But yet we adopt. We don't give $20,000 to charity instead. And we say it's because the two things aren't mutually exclusive, and I can sponsor families and support NGOs and hope for progress. But that isn't going to solve the problem that this child, here today, doesn't have a family.
So how can we say that it's not ok to offer assistance to someone whose situation, right now, is one in which they need help? The fear that we contribute to a mentality of foreigner-as-saviour is certainly a valid one, but I don't think it should necessarily stop us. (I do think though that giving anything to children is best avoided - better to give to the parent if possible, and let him/her be the one to provide for their child. Giving to kids is where the biggest pitfalls lie, really.)

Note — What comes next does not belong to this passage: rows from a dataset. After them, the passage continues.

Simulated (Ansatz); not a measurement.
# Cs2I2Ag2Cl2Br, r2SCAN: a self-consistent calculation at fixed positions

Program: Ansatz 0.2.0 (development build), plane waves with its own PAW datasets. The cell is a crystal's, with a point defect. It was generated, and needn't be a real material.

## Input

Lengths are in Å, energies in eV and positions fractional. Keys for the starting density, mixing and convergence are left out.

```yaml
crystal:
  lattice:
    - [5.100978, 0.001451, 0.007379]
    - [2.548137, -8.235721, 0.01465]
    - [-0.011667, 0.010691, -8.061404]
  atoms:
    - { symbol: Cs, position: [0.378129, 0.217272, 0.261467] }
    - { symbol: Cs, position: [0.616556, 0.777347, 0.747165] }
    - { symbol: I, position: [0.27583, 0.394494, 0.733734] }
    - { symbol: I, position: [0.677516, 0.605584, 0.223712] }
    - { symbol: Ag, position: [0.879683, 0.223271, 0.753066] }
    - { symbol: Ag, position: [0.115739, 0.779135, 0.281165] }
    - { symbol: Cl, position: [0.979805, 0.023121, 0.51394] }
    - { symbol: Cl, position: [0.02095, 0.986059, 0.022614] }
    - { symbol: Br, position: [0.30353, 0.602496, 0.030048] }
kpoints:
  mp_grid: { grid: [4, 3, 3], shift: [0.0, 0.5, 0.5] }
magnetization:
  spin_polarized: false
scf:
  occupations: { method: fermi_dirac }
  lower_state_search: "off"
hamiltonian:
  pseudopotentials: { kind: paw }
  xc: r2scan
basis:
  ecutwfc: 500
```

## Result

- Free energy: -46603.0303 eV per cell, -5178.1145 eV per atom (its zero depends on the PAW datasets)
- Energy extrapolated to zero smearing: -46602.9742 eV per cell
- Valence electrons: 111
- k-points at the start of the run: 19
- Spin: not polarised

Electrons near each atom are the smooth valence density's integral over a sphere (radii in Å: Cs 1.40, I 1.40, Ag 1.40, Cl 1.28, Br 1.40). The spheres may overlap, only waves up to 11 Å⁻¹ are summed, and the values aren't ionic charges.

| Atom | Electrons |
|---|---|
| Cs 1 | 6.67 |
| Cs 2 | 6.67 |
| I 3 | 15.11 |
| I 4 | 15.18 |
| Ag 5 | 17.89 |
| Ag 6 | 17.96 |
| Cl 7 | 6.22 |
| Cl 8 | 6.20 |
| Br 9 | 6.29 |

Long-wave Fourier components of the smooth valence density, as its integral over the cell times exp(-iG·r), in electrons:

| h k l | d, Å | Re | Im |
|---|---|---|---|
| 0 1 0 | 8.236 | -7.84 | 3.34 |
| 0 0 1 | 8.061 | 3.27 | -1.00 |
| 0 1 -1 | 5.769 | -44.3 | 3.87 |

After all, we don't let the fact that by adopting we are contributing to a 'culture of adoption' stop us (maybe we should, but that's a topic for another day.) By adopting from Ethiopia and appearing out with our kids we are still supporting the image of foreigner-as-savior, and making more familiar the concept of adoption - perhaps bringing children into care who would have stayed with their family if international adoption was not known about. And what's a more dangerous result - that someone ends up thinking they can/should ask ferenge for money, or that someone relinquishes a child for the wrong reasons?
And thus ends my novel-length comment. Complex issue, to be sure.